All of the details of the past slowly fade, washed away in the tides of time. Only the things that really stick with you remain on the beach; the rest, the ocean of time reclaims. Over the weekend, I was reflecting on my time in the email marketing industry and all of the people I worked with. Two statements stuck in my head, statements I learned originally from WhatCounts Chairman Dave Tiley and CEO Allen Nance, as their guiding views of how a company should work. When I first heard them, I kind of laughed. They were really obvious, really trite, and almost childish in their simplicity.

The statements:

Do what we say.
Work as a team.

Surely, these folks who have built successful companies over and over again have more than just that?
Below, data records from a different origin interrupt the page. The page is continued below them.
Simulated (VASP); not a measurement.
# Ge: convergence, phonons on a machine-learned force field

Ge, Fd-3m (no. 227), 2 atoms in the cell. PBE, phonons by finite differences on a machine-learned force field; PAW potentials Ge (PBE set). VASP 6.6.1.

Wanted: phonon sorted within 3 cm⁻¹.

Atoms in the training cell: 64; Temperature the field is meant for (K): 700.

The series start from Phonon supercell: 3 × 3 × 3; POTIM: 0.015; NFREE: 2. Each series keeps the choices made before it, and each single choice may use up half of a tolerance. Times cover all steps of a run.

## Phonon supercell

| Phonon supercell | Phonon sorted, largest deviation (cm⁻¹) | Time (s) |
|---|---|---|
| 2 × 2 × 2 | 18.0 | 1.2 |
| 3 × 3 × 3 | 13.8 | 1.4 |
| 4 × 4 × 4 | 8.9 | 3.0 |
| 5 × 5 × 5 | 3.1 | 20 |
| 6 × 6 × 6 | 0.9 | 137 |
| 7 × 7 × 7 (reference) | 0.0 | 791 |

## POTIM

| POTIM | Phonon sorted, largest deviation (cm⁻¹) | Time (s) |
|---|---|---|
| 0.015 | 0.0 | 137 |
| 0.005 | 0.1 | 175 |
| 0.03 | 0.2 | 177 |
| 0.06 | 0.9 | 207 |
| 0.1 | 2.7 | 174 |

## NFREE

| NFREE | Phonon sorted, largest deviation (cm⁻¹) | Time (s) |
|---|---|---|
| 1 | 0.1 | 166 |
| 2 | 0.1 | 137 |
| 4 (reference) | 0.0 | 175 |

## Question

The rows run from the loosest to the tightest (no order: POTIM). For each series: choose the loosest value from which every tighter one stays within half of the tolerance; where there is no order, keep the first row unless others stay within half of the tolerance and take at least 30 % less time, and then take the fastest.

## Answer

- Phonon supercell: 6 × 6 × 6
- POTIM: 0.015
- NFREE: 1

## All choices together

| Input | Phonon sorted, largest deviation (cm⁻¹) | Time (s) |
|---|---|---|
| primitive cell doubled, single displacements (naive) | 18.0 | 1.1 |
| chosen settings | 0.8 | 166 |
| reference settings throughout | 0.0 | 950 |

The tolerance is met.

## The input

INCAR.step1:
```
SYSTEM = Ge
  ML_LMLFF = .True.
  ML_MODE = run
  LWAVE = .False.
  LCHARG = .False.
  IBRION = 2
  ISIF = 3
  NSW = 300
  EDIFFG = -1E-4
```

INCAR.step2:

It turns out that understanding these statements is easy. Doing them organizationally is, however, a Herculean task.

Do what we say. Sounds simple, right? Except that very often, we don’t do what we say. The expression I hear a lot in business is that the cobbler’s kids have no shoes. An email marketing company that has a terrible email newsletter or no email newsletter. A PR firm with no PR for itself. A marketing company with a website straight out of 1999. We don’t do what we say an awful lot. The worst case of this is when you make a promise – to a client, to a customer, to a colleague, to the general public – and then you fail to deliver. You don’t do what you said you would do, and you get lit on fire rightfully for it. Challenging statement #1 then is whether you do what you say, as a company, as an individual, as a marketer. Do you do what you say?

Work as a team. Again, trite and cliche, something that you’d see on an Initech banner or the corporate equivalent of the fortune cookie, your business card. Everyone puts teamwork and people first, everyone’s greatest asset is their people. Except it’s not. Very few companies ever work as a team. Very few teams even work as a team. The worst cases I’ve seen of this has always been in poorly run sales departments, where individual effort results in individual reward, but rarely can sales professionals see that team effort results in greater individual reward as well as team reward. In the absolute worst cases, some companies have so incentivized individual effort that people go out of their way to obstruct others’ efforts. Work as a team is incredibly hard when you have someone who has their own agenda, who isn’t a team player, who doesn’t recognize that at the end of the day, making the company suffer for individual benefit destroys the company, destroys the team. Challenging statement #2 is whether you work as a team – and especially whether your individual efforts help grow teamwork or derail it. Do you work as a team?

If you believe in these two statements, try living them in your work. See how very hard it is to actually do them consistently, day in and day out. If you can, the results will speak for themselves.